The final case study is that of St. Coman’s, Roscommon Town, Co. Roscommon. Unlike the other examples in this thesis which represent large scale use of the cadaver sculptural form, stone CRC1-A is a modest headstone with a simple cadaver motif.
The current church, built in 1775 comprises a three bay nave with castellated tower to the west with clocks on all faces. It was built on a site that was a centre of worship since the 6th century (St. Comans; Siggins 1994) and is “the first church dedicated to St. Coman (Kerrigan and Siggins, 2), for whom Roscommon was named. The current site was said to also be the site of St. Coman’s Abbey and evidence for its early Medieval occupation are present not only in the form of an ancient cross slab (recorded by George Petrie in 1863 as being 9th century in date) but also in the form of repurposed structural elements used to construct a south facing doorway (now boarded up) and windows in the tower. Evidence for it’s 17th century occupation are also identified in the form of two memorial plaques located on either side of the doorway dated to 1696 and 1723 respectively.

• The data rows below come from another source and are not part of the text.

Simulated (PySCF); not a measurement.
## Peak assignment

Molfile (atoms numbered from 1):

Roscommon limestone meant that a skilled workforce of masons resided in the area which is likely the reason for the rich and diverse symbolism to be found at St. Coman’s. Motifs ranging from the crucifixion and passion, mortality and trade symbols can be seen throughout the historic graveyard.
A headstone depicting a cadaver motif was erected for Paterick Tormey who died in 1715. The stone is rectangular in shape and is a typical Upright stele style headstone with curvilinear top. The stone was executed in false relief and has an incised inscription. The border of the stone has a C-Scroll design. An IHS monogram is located on the top portion of the stone above which two cherubs can be seen in the left and right corners respectively. Below this is the dedication to ‘Paterick Tormey’ under which is depicted one of many mortality symbols to be found at St. Coman’s. The lower portion of the headstone depicts the figure of death with a spear in its left hand, impaling a skeletonised figure in a shroud. Above the shrouded figure, a simple linear hourglass is depicted, the appendage of which usually signifying the hour of death in many mortality scenes. Though hourglass motifs are quite typical of the 18th century, death carrying a spear is rare (Siggins 2006, 42). The shroud is a basic design, similar more to that identified at Triskel Christchurch Co. Cork and is bound above the head and below the feet of the figure by a simple rope.
Unlike other examples of the cadaver motif, the shrouded figure in this example does not draw the shroud across his genital region or cover it with its hands. The figure appears recumbent with arms laid on either side of his body fully exposing itself to the world. No details of serpents or toads are included in this stone which is in keeping with the other examples of the cadaver motif on headstones which simply omit this element.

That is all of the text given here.